A ‘people without borders’ is a people without democracy

About 1,100 Central Americans are marching toward the U.S.-Mexico border. Word from this “caravan,” organized by a group called Pueblo Sin Fronteras, which translates as “peoples without borders,”* is that these migrants plan to turn themselves over to U.S. immigration officers and apply for asylum.

(Note, Pueblos sin Fronteras is not connected to a U.S. nonprofit named “People without Borders.”)

It’s worth noting some interesting math, among other things. If the caravan tried to evade the U.S. Border Patrol but was caught, it would be about equal to the number of illegal entrants caught every day at the southern border.

The border patrol caught 310,531 in fiscal 2017. In the first five months of fiscal 2018, apprehensions are up a bit, to about 900 a day. These are people caught trying to sneak into the U.S. between checkpoints.

It’s a huge problem.

At least 10 million people are in here illegally. Many snuck in. Many others overstayed visas. Nearly 1,000 more are caught every day trying to cross. And another 2,000 a day overstay their visas.

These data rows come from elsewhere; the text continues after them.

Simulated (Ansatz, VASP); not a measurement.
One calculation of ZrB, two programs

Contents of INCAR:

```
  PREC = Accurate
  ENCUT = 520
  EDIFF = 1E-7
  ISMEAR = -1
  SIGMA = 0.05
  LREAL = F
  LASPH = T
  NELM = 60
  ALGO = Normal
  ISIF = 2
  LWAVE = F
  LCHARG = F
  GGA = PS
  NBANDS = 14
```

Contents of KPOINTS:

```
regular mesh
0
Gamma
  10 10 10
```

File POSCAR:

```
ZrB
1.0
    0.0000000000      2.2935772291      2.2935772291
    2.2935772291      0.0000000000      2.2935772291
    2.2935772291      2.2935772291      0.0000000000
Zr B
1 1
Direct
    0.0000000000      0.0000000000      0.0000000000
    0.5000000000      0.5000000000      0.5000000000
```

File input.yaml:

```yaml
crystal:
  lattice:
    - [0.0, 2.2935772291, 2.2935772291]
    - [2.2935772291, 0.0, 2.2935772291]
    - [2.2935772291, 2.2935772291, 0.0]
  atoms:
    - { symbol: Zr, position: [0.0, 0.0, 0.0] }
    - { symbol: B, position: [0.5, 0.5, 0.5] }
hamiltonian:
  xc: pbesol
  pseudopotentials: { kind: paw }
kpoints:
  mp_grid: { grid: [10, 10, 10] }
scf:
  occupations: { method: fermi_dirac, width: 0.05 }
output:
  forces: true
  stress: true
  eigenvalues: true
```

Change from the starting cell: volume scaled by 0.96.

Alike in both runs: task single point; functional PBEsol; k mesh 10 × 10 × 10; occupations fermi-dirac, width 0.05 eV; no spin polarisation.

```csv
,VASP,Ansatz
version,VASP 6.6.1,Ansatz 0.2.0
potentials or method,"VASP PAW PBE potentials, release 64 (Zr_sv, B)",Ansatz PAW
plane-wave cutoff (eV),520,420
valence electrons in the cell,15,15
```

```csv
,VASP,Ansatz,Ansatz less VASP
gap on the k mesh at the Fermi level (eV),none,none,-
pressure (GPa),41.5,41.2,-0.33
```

We aren’t a “people without borders,” and we never should be. President Trump has ramped up border enforcement, but there is more work to do, and Congress should make sure our border patrol has the manpower, equipment, funds, and authority to do what is needed.

Border enforcement isn’t any old aspect of law enforcement. Democratic self-determination and the rule of law hinge on it.

A country without borders, Trump says repeatedly, is no country at all. This is true, and it’s important. National democracy is the biggest form that democracy takes in today’s world. In a democratic nation, self-determination includes determining who is part of the nation.

If we really believe in the ideas of the Enlightenment, then we have to believe in self-determining, democratic nations. That means we have to believe in immigration control.

How much immigration to have, and of what sort, is a live debate. We support something more open than Trump’s rhetoric would prescribe. We don’t favor cuts in the level of legal immigration, but we agree with the president’s tilt toward high-skilled newcomers.

If we have laws and don’t enforce them, while so many of our business and political elites cheer the lax enforcement, we are trading democracy for oligarchy.

Illegal immigration corrodes the rule of law more than most lawbreaking. It creates subcultures and neighborhoods where families and communities live in the shadows. This means they’re less likely to call the police or operate above board, leaving their families vulnerable to the worst among them.

Trump’s critics blame this on aggressive deportation efforts. That can be debated, but we should all agree that the best place to enforce immigration law is at the border.

The Pueblo Sin Fronteras people want asylum status. This country has always welcomed genuine refugees, which is to say, people who have a well-founded fear of persecution in their own country. But migrants are not the same thing as asylum seekers. And anyway, why is the U.S. responsible for people from Guatemala tramping across a huge country such as Mexico, simply because this is where they would prefer to live? Asylum seekers, properly defined, are fleeing for their lives. They have the right to safety, not to residence in the land of milk of honey.

Imagine there’s no countries. It may sound nice in a John Lennon song, but it is facile and ill-considered. In reality, a land without a border is inhabited by a people without the rule of law or democracy.

—-

* UPDATE/CLARIFICATION: The original version of this editorial apparently left many readers believing that the caravan group, Pueblos Sin Fronteras was the same as a U.S.-based nonprofit with the name “People Without Borders.” They are not connected in any way.